For importing CSV data into a PostgreSQL database one can use the COPY
command as follows:
COPY AISInput(T, TypeOfMobile, MMSI, Latitude, Longitude, NavigationalStatus, ROT, SOG, COG, Heading, IMO, CallSign, Name, ShipType, CargoType, Width, Length, TypeOfPositionFixingDevice, Draught, Destination, ETA, DataSourceType, SizeA, SizeB, SizeC, SizeD) FROM '/home/mobilitydb/DanishAIS/aisdk_20180401.csv' DELIMITER ',' CSV HEADER;
This import took about 3 minutes on my machine, which is an average laptop. The CSV file has 10,619,212 rows, all of which were correctly imported. For bigger datasets, one could alternative could use the program pgloader.
We clean up some of the fields in the table and create spatial points with the following command.
UPDATE AISInput SET NavigationalStatus = CASE NavigationalStatus WHEN 'Unknown value' THEN NULL END, IMO = CASE IMO WHEN 'Unknown' THEN NULL END, ShipType = CASE ShipType WHEN 'Undefined' THEN NULL END, TypeOfPositionFixingDevice = CASE TypeOfPositionFixingDevice WHEN 'Undefined' THEN NULL END, Geom = ST_SetSRID( ST_MakePoint( Longitude, Latitude ), 4326);
This took about 5 minutes on my machine. Let's visualize the spatial points on QGIS.

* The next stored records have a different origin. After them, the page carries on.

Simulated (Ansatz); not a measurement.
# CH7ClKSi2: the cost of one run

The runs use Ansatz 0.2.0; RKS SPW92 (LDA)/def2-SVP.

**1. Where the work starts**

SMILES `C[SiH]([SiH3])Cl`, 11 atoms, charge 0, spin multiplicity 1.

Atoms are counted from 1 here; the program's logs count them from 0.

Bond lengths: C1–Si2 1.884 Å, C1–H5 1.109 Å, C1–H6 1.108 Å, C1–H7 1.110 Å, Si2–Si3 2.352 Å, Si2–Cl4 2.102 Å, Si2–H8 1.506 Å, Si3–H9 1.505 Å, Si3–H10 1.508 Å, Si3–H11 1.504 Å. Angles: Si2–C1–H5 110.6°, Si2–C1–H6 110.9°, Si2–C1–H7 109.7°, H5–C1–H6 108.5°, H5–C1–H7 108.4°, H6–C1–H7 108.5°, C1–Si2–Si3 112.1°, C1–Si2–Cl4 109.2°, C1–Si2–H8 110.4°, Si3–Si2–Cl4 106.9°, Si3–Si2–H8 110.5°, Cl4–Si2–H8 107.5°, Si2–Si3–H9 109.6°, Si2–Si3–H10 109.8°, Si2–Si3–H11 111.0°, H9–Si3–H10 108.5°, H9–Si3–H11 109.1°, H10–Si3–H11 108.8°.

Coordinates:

Clearly, there are noise points that are far away from Denmark or even outside earth. This module will not discuss a thorough data cleaning. However, we do some basic cleaning in order to be able to construct trajectories:
Filter out points that are outside the window defined by bounds point(-16.1,40.18) and point(32.88, 84.17). This window is obtained from the specifications of the projection in https://epsg.io/25832.
Filter out the rows that have the same identifier (MMSI, T)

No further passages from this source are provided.